I'll let you know if I ever see one <wink>.  Seriously, one of the apps I've
especially got in mind is filtering the high-volume mailing lists on
python.org.  The only kind of FP I see there now in tests is adminstrative
requests to *-request addresses, which typically consist of a one word
"subscribe" or "unsubscribe" (themselves words with high spamprobs!),
followed by 6KB of employer-generated HTML disclaimers, and/or a forwarded
spam or conference announcement the sender didn't like.  There's still a
very low FP rate even on those, but text analysis simply can't be expected
to nail them every time.  Under SpamAssassin, those recipient addresses are
given strong ham boosts by the python.org email admin.
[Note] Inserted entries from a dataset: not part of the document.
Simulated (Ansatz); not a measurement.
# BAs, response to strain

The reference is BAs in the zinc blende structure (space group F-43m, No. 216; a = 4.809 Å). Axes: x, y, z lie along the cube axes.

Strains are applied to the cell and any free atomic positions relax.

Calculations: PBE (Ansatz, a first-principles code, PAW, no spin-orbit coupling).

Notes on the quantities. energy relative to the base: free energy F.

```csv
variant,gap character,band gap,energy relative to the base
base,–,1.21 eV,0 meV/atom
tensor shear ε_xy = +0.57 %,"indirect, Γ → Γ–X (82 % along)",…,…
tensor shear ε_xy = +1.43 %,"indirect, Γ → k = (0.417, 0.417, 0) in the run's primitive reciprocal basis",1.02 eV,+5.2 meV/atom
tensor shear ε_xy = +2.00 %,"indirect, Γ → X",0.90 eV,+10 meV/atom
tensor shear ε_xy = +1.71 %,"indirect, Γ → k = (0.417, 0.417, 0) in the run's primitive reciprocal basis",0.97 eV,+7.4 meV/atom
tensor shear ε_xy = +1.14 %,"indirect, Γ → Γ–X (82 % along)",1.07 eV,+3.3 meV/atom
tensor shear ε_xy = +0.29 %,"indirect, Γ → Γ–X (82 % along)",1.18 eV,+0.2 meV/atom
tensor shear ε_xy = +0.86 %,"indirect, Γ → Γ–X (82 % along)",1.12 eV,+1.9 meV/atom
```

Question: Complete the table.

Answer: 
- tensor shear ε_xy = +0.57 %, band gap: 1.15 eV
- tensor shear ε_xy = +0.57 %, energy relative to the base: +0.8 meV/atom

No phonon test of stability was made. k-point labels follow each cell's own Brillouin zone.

> * Finally, if anyone needs more spam, I get over 300 a day (I've been
> around a while!) and have a cleaned corpus of over 130MB of spam and
> foreign email.  Also, given all the legit web-marketing email I get
> because of the url registration work I've done, I've got tons of the
> spammiest ham you could imagine.

Wasn't Paul Graham collecting corpora?  Yup, still is:

    http://www.paulgraham.com/spamarchives.html

Getting vast quantities of spam isn't a problem anymore, but getting vast
quantities of ham is.  Since your spammy ham is presumably business-related,
I assume you can't share it.  Or can you?  Mixing spam and ham from
different sources also causes worlds of problems (indeed, we still (by
default) ignore most of the header lines partly for that reason, else the
system gets great results for bogus reasons).